Utah auto dealer Rick Warner began forging the last link in his two-block Auto Plaza Friday with the groundbreaking for the state's first Saturn franchise at 800 South and West Temple.

In September, Warner was named the exclusive Utah dealer for General Motor's new Saturn line of cars.Construction of the $2 million dealership - located just south of the Rick Warner Ford facility - should be completed by August, said Warner. To be named Saturn of Salt Lake, the facility will comprise 15,500 square feet on two acres. The entire Auto Plaza complex covers the two blocks in the area of 700 to 800 South streets and Main to West Temple.

Satellite Rick Warner Saturn dealerships also are planned for the south end of the Salt Lake Valley, Provo and Ogden, he said.

Warner is among an initial group of 130 Saturn dealers expected to be operational in 33 states by the end of the year.

At Friday's groundbreaking, guests got a close-up look at a new Saturn car fresh from the Spring Hill, Tenn., factory.

The Saturn project was first announced by GM in 1983 as an attempt to beat the Japanese at what was then their only game: producing low-cost, fuel-efficient, small cars.

Today, eight years and $3 billion in investment later, the first Saturn cars now are rolling off the assembly lines and into a marketplace that has become much more crowded than when the proj-ect first was conceived by former GM Chairman Roger Smith.

Richard G. LeFauve, Saturn Division president, said it will take one thing to make the gamble pay off: quality. "We won't have a second chance" to establish Saturn in what has become a hotly competitive car market, LeFauve said.

But Warner is confident Saturn will be a success. Last July, he was invited with a group of other prospective dealers to test-drive pre-production Saturn cars at GM's Desert Proving Ground near Mesa, Ariz. Warner and the others also were allowed to drive a group of "the competition's" cars in order to evaluate them head-to-head.

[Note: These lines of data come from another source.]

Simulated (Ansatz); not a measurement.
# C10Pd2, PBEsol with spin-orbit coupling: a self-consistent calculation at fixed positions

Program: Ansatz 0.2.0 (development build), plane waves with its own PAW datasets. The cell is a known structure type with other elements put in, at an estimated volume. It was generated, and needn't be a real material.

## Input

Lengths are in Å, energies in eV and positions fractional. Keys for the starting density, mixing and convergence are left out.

"They (the Saturns) were terrific," said Warner. "I thought their performance was exciting and a real advantage over their competitors. They also had an advantage in styling and especially in quality."

A sedan and a sporty 2+2 coupe were the first Saturn models to go on sale in November at prices in the $8,000 to $12,000 range - head-on competition for such successful small cars as the Honda Civic and the Toyota Corolla.

The first Saturns debuted in Southern California, considered the nation's toughest car market. Other dealerships are opening through the year.

On hand for Friday's groundbreaking, including local dignitaries, were Rick Thompson, Saturn field executive-Los Angeles; Paul Johnson, Saturn area manager-West; Nanette Wiatr, corporate communications-Los Angeles; Les Waliszewski, work unit modular adviser for Saturn interiors.

Architect for the new dealership is Smith and Layton; general contractor is McCullough Engineering and Contracting Co., both of Salt Lake City.